CRI-O features OpenTelemetry tracing support since v1.23.0 and is working on continuously improving them, for example by attaching the logs to the traces or extending the spans to logical parts of the application. This helps users of the traces to gain the same information like parsing the logs, but with enhanced capabilities of scoping and filtering to other OTEL signals. The CRI-O maintainers are also working on a container monitoring replacement for conmon, which is called conmon-rs and is purely written in Rust. One benefit of having a Rust implementation is to be able to add features like OpenTelemetry support, because the crates (libraries) for those already exist. This allows a tight integration with CRI-O and lets consumers see the most low level tracing data from their containers.

The containerd folks added tracing support since v1.6.0, which is available by using a plugin. Lower level OCI runtimes like runc or crun feature no support for OTEL at all and it does not seem to exist a plan for that. We always have to consider that there is a performance overhead when collecting the traces as well as exporting them to a data sink. I still think it would be worth an evaluation on how extended telemetry collection could look like in OCI runtimes. Let's see if the Rust OCI runtime youki is considering something like that in the future.

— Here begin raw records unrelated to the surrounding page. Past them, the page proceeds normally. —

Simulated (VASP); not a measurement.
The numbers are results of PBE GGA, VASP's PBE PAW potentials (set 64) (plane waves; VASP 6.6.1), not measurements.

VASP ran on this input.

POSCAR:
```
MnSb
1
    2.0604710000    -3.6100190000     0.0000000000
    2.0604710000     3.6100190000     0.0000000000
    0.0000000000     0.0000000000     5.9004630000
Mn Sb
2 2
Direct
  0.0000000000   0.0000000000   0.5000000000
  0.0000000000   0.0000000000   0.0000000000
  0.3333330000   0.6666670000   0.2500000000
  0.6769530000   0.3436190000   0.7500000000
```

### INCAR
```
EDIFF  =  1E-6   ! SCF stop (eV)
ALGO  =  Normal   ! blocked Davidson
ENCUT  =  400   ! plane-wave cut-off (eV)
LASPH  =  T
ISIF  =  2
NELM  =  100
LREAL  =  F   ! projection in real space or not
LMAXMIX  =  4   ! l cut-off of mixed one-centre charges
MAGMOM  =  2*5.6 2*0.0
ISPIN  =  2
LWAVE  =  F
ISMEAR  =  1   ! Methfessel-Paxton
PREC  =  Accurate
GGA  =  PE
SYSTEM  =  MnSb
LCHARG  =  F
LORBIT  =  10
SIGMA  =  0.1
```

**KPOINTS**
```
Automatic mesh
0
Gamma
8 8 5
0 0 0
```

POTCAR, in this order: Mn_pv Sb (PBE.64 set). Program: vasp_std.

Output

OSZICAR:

I'll show you how to give it a try. For my demo I'll stick to a stack with a single local node that has runc, conmon-rs, CRI-O, and a kubelet. To enable tracing in the kubelet, I need to apply the following KubeletConfiguration:

apiVersion: kubelet.config.k8s.io/v1beta1
kind: KubeletConfiguration
featureGates:
  KubeletTracing: true
tracing:
  samplingRatePerMillion: 1000000

A samplingRatePerMillion equally to one million will internally translate to sampling everything. A similar configuration has to be applied to CRI-O; I can either start the crio binary with --enable-tracing and --tracing-sampling-rate-per-million 1000000 or we use a drop-in configuration like this:

cat /etc/crio/crio.conf.d/99-tracing.conf
[crio.tracing]
enable_tracing = true
tracing_sampling_rate_per_million = 1000000

To configure CRI-O to use conmon-rs, you require at least the latest CRI-O v1.25.x and conmon-rs v0.4.0. Then a configuration drop-in like this can be used to make CRI-O use conmon-rs:

cat /etc/crio/crio.conf.d/99-runtimes.conf
[crio.runtime]
default_runtime = "runc"

[crio.runtime.runtimes.runc]
runtime_type = "pod"
monitor_path = "/path/to/conmonrs" # or will be looked up in $PATH

That's it, the default configuration will point to an OpenTelemetry collector gRPC endpoint of localhost:4317, which has to be up and running as well. There are multiple ways to run OTLP as described in the docs, but it's also possible to kubectl proxy into an existing instance running within Kubernetes.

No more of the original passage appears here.